Italian composer Ennio Morricone and Icelandic singer Bjork have won the 2010 Polar Music Prize.
They will be invited to accept the award, which includes 1 million kronor ($130,000) each in prize money, at a ceremony in Stockholm later this year.
The Polar Music Prize is Sweden’s biggest music award and is typically shared by a pop artist and a classical musician. It was founded by Stig Anderson, manager of Swedish pop group ABBA, in 1989.
Prize committee Chairman Alfons Karabuda said 44-year-old Bjork personifies the border-breaking attributes sought by the committee, “bravely and without compromises.”
Bjork sang in various Icelandic bands in the 1980s and rose to international fame with her solo album “Debut” in 1993. She has since released five more solo albums as well as film soundtracks and compilations. She also won the Cannes Film Festival’s 2000 award for best actress for her role in Lars von Trier’s “Dancer in the Dark.”
“With her deeply personal music and lyrics, her precise arrangements and her unique voice, Bjork has already made an indelible mark on pop music and modern culture at large, despite her relative youth,” the prize committee said in its citation.
Morricone, 71, has composed more than 400 film scores, including the iconic theme from “The Good, the Bad and the Ugly” and other spaghetti westerns directed by Sergio Leone.

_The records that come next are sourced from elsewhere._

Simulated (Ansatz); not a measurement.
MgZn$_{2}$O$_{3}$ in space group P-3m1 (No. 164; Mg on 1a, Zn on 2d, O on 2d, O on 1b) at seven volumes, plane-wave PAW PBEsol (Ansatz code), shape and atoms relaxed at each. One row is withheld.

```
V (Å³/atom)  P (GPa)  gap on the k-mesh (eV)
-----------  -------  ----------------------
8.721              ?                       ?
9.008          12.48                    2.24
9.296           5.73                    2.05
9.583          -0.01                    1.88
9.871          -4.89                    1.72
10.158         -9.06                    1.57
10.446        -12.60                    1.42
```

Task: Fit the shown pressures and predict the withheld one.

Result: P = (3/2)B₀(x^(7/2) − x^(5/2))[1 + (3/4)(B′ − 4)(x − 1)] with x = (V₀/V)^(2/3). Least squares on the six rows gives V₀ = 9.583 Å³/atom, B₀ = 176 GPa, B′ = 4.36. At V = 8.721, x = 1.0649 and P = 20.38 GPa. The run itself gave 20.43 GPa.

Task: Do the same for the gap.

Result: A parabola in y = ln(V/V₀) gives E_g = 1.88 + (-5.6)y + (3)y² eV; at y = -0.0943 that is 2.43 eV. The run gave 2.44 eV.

The prize committee said his “congenial compositions and arrangements” help lift “existence to another plain, making the mundane feel like dramatic scenes in full Cinemascope.”
“He built up a brand new kind of music that set the tone for half a century of film music, but also influenced and inspired a number of musicians in the spheres of pop, rock and classical music,” the committee said in its quotation.
Last year’s award was shared by British musician Peter Gabriel and Venezuelan composer Jose Antonio Abreu.